Sunday, 9 July 2017

Are Swedish Tuitions Fees Actually Higher Than in England or Australia?

University fees and the UK Labour Party's bold attempt to scrap them was a popular talking point during the UK's recent election. In general, the argument for entirely government-funded universities is popular, both among university students and constituents at large, in the UK as well as Australia and U.S. Many people who learn of my Swedish origin seem well-informed about Sweden's generous support for students and for not charging tuition fees even for top-universities. They're seldom as well informed about what it actually means  or that costs of attending university is probably lower in both England and Australia. Let me show you how.

Before we delve into the comparison between Sweden, Australia and England, let's look at some basic background to university finance. The entire idea with university education is that it pays off  not just socially, but economically  from the individual's point of view; via better jobs, higher lifetime earnings or lower risks of suffering unemployment (there's some dispute here, and insofar as it ever existed, the wage premium from a university degree has definitely shrunk over the last decades). The bottom line remains: if a university education increases your lifetime earnings and thus acts as an investment that yield individual benefits down the line, then we can appropriately and equitably finance that with loans. As an individual you have the financial means to pay back your loan with interest; as a lender, you have a market to earn money  neither of which is much different from, say, a small business borrowing money to invest and build-up his business.

Another general reason – perhaps the most important reason – for why we wouldn't want to artificially price a service such as university education at 0 is strictly economical: it bumps up demand above what's economically-warranted. University educations are scarce economic goods with all the properties we're normally concerned about (has an opportunity cost in its use of rivalrous resources, with benefits accruying primarily to the individuals involved in the transaction), the use and distribution of which needs to be subject to the same market-test as every other good.
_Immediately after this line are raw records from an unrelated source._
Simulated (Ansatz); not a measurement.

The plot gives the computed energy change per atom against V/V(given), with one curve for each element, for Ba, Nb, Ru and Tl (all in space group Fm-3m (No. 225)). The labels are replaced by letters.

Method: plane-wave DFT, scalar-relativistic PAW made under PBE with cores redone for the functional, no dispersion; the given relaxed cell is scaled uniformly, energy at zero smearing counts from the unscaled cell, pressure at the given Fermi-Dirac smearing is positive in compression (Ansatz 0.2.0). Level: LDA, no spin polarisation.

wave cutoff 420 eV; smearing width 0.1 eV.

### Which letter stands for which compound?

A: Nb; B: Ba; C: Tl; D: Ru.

From a political or social-justice point of view, such arguments tend to carry very little weight, which is why the funding-side matters so much. Because of debt-aversion or cultural reasons, lower socioeconomic stratas of societies tend not to go to university as much as progressives want them to, scrapping tuition fees seems like a benefit to those sectors of society. When the financing of those fees come out of general taxation however, they can easily turn regressive in their correct economic meaning, disproportionately benefitting those well off rather than the poor and under-privileged they intended to. Mark Littlewood explained this in his snappy-yet-accurate post the other day:
The idea that graduates should make no contribution towards the tertiary education they will significantly benefit from it, while expecting the minimum wage hairdresser in Hull, or waiter in Wokingham to pick up the bill by paying higher taxes (or that their unborn children and grandchildren should have to pay them due to higher borrowing) is highly regressive.
In this way, a tuition fee can be highly beneficial, even from a die-hard social justice point of view:
The price mechanism has seen richer students actually having to make a choice about whether or not they should go to university. Although not nearly enough people say it, university is not for everyone. It is the price mechanism that confronts students, who perhaps would go to university to fulfil an expectation rather than for any wider economic or societal benefit, with a cost as well as a benefit to attending university. 
Prices serve a socially-beneficial purpose (doh), and that mechanism applies even in sectors people mistakenly believe to be "public" or "social", access to which should be "human rights" or similar nonsense.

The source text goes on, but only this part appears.